Robin Campbell, CIPP/US, CIPM, and Elliot Golding, CIPP/US, have both transitioned from their roles on Crowell & Moring’s privacy and cybersecurity team to new positions at Squire Patton Boggs’ Washington office.
Campbell, formerly a co-chair of Crowell’s cybersecurity and privacy group, is now co-chairing the Data Privacy & Cybersecurity Group at SPB, where she will focus specifically on automotive issues. Golding, a counselor at Crowell & Moring, took on the role of partner, with a health care speciality.
SPB’s vast network of global offices and perspectives was a draw for both privacy pros. “In this day and age, you need experts on the ground in different jurisdictions,” Campbell said. Of additional interest was the firm’s representation of many different disciplines. “They have a very expansive automotive industry practice, a privacy and cybersecurity space, a product liability space, a strong policy practice space…” she continued, trailing off. These options were hard to resist.
Golding agreed. “I wasn’t running away,” he said, speaking of Crowell & Moring. “They’re wonderful people.” It just so happened that the opportunity at SBP was the perfect fit. Echoing Campbell, he emphasized the importance of that “global presence,” something he believes provides the best service for clients. After all, “they’re not just thinking about the U.S.,” he said.
The dual move was a serendipitous one. "We weren't a package deal,” Golding said. It just so happened that the six-year-long colleagues were both looking for a new move at the same time, and both ended up landing at SPB. The rest is history.
While the Campbell and Golding have only been with the firm a month, they’ve already begun working hard. “We’ve hit the ground running,” Golding said. “This place is really fantastic. Our colleagues are very excited to be here, and we’re really excited to be here.”
That verve isn’t just trite emotion; it’s already translated into actionable plans for both Campbell and Golding as they consider their future with SPB.
Campbell is particularly focused on expanding her work with autonomous vehicles. “These issues touch on everything in the future of privacy and cybersecurity,” she said. “How are these devices going to change the insurance industry? How are they going to affect the auto industry?” There are additional questions surrounding protecting connected cars from hackers, how to make these vehicles' privacy statements more readable for users, and on and on. “Autonomous vehicles are going to be a huge change in the face of our comer interaction, putting privacy and cybersecurity [in the forefront],” she said. “All these issues I find fascinating.”
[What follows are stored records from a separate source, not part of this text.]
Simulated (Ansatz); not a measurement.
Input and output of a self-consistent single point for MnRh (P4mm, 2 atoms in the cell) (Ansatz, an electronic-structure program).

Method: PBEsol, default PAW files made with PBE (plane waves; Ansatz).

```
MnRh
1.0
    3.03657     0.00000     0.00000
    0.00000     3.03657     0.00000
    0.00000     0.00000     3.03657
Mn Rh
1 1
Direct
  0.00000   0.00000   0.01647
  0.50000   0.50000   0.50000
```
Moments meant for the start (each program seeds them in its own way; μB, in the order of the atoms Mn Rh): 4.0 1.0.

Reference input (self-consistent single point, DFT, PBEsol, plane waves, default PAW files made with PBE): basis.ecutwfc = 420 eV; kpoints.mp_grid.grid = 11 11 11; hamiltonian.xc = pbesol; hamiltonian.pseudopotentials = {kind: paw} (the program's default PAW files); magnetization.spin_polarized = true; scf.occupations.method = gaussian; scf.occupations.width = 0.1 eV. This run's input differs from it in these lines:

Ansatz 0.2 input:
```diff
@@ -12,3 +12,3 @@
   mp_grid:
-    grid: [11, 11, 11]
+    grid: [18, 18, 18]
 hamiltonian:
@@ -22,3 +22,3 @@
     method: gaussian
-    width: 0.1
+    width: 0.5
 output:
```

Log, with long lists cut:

For Golding, health care has his interest. “It’s an overstatement to say it’s a rapidly developing area,” he said. “As technology increases, the privacy and cybersecurity issues are changing every day.” He knows he’ll have his hands full.
As to what they’ll bring to the table, Campbell added that beyond their experience and passion, their “east coast perspective” will shed new light on the seemingly countless General Data Protection Regulation issues, which SPB is also working on in earnest. “They need folks here who know how to bring that home,” she said.
Their work will complement Monika Kuschewsky, CIPP/E, who recently joined Squire Patton Boggs as a partner in its Brussels office.